The position of the observer relative to the projected light signal is also very important for the light signal to be perceived correctly. Therefore, it is very helpful if the position of the observer is also taken into account to modify the projected image.

In some embodiments, the modification of the light signal is based on optical properties of the surface.

"Optical properties" of the surface in the sense of this invention are color, brightness (i. intensity), reflectivity, surface structure.

It is helpful if the optical light signal is modified so that it is easier to perceive by the observer. For example, on a light-colored surface, the light signal should be displayed in a darker color. On a very dark or black surface the optical light signal should be projected in white-color.

In some embodiments, the modification of the light signal is based on data representing environmental conditions.

"Environmental conditions" in the sense of this invention are humidity which can be detected by the rain sensor of the vehicle and the temperature of the surrounding of the vehicle. Other sensory data which is detected from the environment of the vehicle can also be used. An example is the sound of a siren detected with a microphone.

It is helpful to determine environmental conditions like rain or freezing temperatures and use data on these environmental conditions in order to modify the signal accordingly. A black surface of the road can exhibit mirror like reflection when it is wet with rain or covered by a few millimeters of water. It is helpful if this mirror like property of the surface is taken into account for the modification of the optical light signal.

In some embodiments, the determination of the position of the observer comprises determining a position of a headbox or an eye position of the observer.

Cameras and lidar or radar sensors can be used in order to determine the position of a headbox or the eye position of the observer. To determine the eye position, the method of eye tracking is often used. Using data on the position of the headbox or the eye position of the observer will allow the calculation of the modification to become more precise.

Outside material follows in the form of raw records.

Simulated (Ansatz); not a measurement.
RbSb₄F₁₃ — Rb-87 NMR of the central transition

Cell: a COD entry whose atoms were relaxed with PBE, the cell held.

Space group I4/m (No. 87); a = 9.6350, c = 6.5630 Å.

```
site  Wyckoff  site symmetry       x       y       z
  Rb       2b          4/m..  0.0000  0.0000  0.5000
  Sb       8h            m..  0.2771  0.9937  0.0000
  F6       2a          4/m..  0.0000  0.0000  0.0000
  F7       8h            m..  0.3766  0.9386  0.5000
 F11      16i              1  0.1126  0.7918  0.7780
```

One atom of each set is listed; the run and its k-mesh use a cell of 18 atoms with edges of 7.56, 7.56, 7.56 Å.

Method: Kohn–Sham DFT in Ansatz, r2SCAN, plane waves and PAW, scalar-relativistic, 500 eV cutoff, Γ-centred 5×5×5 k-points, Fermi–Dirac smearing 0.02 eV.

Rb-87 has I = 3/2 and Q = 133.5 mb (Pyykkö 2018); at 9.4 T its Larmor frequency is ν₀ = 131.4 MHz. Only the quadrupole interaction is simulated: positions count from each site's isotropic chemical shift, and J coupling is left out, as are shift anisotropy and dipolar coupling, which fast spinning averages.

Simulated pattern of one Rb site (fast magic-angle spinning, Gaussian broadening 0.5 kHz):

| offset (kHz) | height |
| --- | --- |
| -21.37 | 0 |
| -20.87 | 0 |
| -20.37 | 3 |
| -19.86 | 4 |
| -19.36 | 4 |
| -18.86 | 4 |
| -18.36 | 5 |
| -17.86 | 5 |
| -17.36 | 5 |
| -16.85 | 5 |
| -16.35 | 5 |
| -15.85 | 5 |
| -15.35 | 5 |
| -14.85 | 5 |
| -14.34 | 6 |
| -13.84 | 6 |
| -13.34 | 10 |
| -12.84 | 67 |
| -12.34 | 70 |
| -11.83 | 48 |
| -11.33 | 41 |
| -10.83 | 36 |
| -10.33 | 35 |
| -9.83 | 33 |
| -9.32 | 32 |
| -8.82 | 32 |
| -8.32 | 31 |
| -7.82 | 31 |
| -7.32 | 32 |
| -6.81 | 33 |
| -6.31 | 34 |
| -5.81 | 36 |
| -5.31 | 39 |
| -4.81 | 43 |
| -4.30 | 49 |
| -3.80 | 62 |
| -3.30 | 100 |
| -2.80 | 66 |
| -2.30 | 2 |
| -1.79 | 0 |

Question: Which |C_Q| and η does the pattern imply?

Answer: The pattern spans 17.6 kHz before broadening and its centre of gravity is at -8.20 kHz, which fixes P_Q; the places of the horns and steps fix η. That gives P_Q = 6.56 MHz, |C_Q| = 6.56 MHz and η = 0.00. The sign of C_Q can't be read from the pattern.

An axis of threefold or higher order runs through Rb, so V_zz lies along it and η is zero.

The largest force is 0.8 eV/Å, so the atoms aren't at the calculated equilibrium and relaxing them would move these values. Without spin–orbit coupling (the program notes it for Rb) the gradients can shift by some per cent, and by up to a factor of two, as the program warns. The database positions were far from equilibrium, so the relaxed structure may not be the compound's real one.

In some embodiments, the modification of the light signal is based on the presence of an obstruction.

An "obstruction" in the sense of the invention is an object which is preventing the observer from perceiving the optical light signal correctly if it is blocking the line of sight. A wall for example may obstruct the view of the observer or result in a distorted image when the image is supposed to be projected on the surface of the ground on which the vehicle is standing.

It is helpful to take obstructions like walls into account and modify the optical light signal accordingly so that it can be better perceived by the observer without being blocked or distorted.

A second aspect of the present invention is a computer program comprising instructions which, when the program is executed by a computer, cause the computer to carry out the method according to the first aspect or any of its embodiments.

A third aspect of the present invention is a computer readable storage medium comprising instructions which, when executed by a computer, cause the computer to carry out the method according to the first aspect or any of its embodiments.

A fourth aspect of the present invention is a signaling device of a vehicle, as defined in claim <NUM>.

A "signaling device" in the sense of this invention is a device which is suitable to output the light signal representing the image to the surroundings of the vehicle. A typical example of a signaling device comprises a control computer and a projector which is mounted to the vehicle and which is beaming information onto a surface in the periphery of the vehicle. The headlights of the vehicle can also be used as a projector. The method of the first aspect can be beneficially realized with a device according to the fourth aspect.

As mentioned, the signaling device is configured to modify the optical light signal according to data representing at least three-dimensional spatial coordinates of the surface.

Such a signaling device is used to avoid distortions of the optical light signal and/or to avoid missing parts of the image of the optical light signal.

In some embodiments, the signaling device is configured to modify the optical light signal according to data representing a position of a headbox or an eye position of the observer.

Such a signaling device is able to display the image of the optical light signal correctly independent of the position of the observer.

A fifth aspect of the present invention is a road vehicle comprising a signaling device according to the fourth aspect.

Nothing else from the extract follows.